About the Series ...
This is the twenty-first article of the series, MDX
Essentials. The series is designed to provide hands-on application of the
fundamentals of the Multidimensional Expressions (MDX) language, with
each tutorial progressively adding features designed to meet specific
real-world needs.
For more information about the series in general, as well as
the software and systems requirements needed for getting the most out of the
lessons included, please see the first article, MDX at
First Glance: Introduction to MDX Essentials.
Note: Service Pack 3 updates are assumed for MSSQL
Server 2000, MSSQL Server 2000 Analysis Services, and the related Books
Online and Samples.
What We Accomplished in our Last Article
In the
last article of the series, Subset
Functions: The Tail() Function, we
continued our group of three articles surrounding functions whose primary
purpose is to perform operations on subsets. We introduced the Tail()
function, with which we can return a subset from the end of a set. We
commented upon the operation of the function, and then examined its syntax.
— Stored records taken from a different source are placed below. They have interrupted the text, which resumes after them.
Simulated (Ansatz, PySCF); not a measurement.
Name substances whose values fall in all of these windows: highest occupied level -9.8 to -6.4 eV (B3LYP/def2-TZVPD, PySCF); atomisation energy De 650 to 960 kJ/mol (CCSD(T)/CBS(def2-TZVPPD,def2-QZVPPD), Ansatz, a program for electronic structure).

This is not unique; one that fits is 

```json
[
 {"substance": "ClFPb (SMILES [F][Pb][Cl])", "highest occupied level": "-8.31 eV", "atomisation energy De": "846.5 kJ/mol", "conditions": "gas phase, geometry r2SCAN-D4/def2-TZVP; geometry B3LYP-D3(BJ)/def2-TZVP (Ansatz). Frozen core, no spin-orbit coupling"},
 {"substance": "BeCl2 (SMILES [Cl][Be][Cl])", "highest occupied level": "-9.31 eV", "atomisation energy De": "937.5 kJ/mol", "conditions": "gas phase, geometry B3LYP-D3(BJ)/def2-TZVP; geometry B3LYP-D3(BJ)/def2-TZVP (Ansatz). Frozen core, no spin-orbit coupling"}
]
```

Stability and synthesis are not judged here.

Next, we undertook practice examples with the function, based upon hypothetical
business requirements, following the approach we have used throughout the
series.
In our practice set, we intentionally replicated the
requirements we had simulated in working with the Head() function in the
article that preceded it, so as to compare the Tail() and Head()
functions, and to note their similarities in operation, as well as to contrast
the results datasets they returned. Throughout the practice examples, we
briefly discussed the results datasets we obtained with regard to the Tail()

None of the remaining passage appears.